The Book: Nothing to Envy: Ordinary Lives in North Korea by Barbara Demick
The Story: North Korea is a brutal dictatorship and pretty much every single thing about living there is terrible.
I read this book and A Thousand Lives around the same time, and I was struck by the similarities. I don’t know if that speaks worse of Jonestown or of North Korea. Both stories center around control, and the control a leader can exert over his followers through both manipulation and fear. Nothing to Envy is based on Demick’s interviews with North Korean refugees now living in South Korea. We find out about the every-day reality of life in North Korea through several different families who eventually left, and some of the most gripping passages center around how they managed to escape. The two characters we hear from the most are a young couple, Jun-Sang and Mi-Ran, who met at the movies as teenagers and carried on a forbidden romance for about ten years. Despite having been together for so long, they didn’t trust each other with their reservations about the government or their desire to escape, and they both escaped and ended up in South Korea independently. In North Korea, a person feels like they’re always being watched, and they truly can’t trust anyone. And, of course, they’re always desperately hungry.

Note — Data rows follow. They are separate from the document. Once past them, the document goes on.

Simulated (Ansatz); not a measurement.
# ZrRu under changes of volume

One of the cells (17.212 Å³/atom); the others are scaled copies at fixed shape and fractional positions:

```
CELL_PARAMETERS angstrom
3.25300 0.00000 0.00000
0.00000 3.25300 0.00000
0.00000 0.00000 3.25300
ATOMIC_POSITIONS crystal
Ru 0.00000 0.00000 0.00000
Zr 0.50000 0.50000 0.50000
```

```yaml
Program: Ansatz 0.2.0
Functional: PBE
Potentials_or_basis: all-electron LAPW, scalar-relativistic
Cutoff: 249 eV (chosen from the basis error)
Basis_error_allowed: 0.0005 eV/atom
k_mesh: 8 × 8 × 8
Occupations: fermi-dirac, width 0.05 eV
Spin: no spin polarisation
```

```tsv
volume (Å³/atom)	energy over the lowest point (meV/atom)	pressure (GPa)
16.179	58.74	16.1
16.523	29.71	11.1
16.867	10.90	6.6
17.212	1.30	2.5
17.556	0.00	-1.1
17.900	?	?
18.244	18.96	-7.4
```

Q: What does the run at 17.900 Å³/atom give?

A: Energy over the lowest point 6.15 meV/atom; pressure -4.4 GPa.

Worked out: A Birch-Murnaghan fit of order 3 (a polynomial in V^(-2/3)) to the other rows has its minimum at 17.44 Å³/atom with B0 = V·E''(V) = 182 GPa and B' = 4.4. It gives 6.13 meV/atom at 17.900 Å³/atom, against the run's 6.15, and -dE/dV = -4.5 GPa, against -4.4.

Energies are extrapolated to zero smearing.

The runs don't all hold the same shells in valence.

The Book: The Girls Who Went Away: The Hidden History of Women Who Surrendered Children for Adoption in the Decades Before Roe v. Wade by Ann Fessler
The Story: Back in “the day,” before it was acceptable to be a single mother, women who got pregnant were sent away and forced to give up their babies and then go back to their lives as if nothing ever happened.
You know the good old days, right? The 1950s! Before abortion and premarital sex corrupted our pure American culture. This book details the behind-the-scenes horror experienced by young women who had the misfortune of falling pregnant unmarried. The book is made up of individual chapters, each telling the first-person story of one of the women Fessler interviewed. The stories all follow similar themes. Usually, the women were sent to maternity homes and had their children taken moments from birth. Most of the women would have preferred to keep their children, but felt as though they had no choice, and none of them were able to take their babies back, though several tried. Though the stories share some similarities, each woman’s perspective is unique and each woman interprets her experience a little differently. I feel like this is one of those aspects of history that people don’t want to talk about, something that happened in American society we’d rather pretend didn’t. Of course, that’s the side of history I’ve always been most fascinated with. This book is rather rage-inducing at times, but consistently engrossing and informative.
The Book: Death at SeaWorld: Shamu and the Dark Side of Killer Whales in Captivity by David Kirby
The Story: SeaWorld, and other similar parks, make a lot of money off of the suffering of intelligent, compassionate animals, and sometimes the animals go a bit psychotic and harm their trainers.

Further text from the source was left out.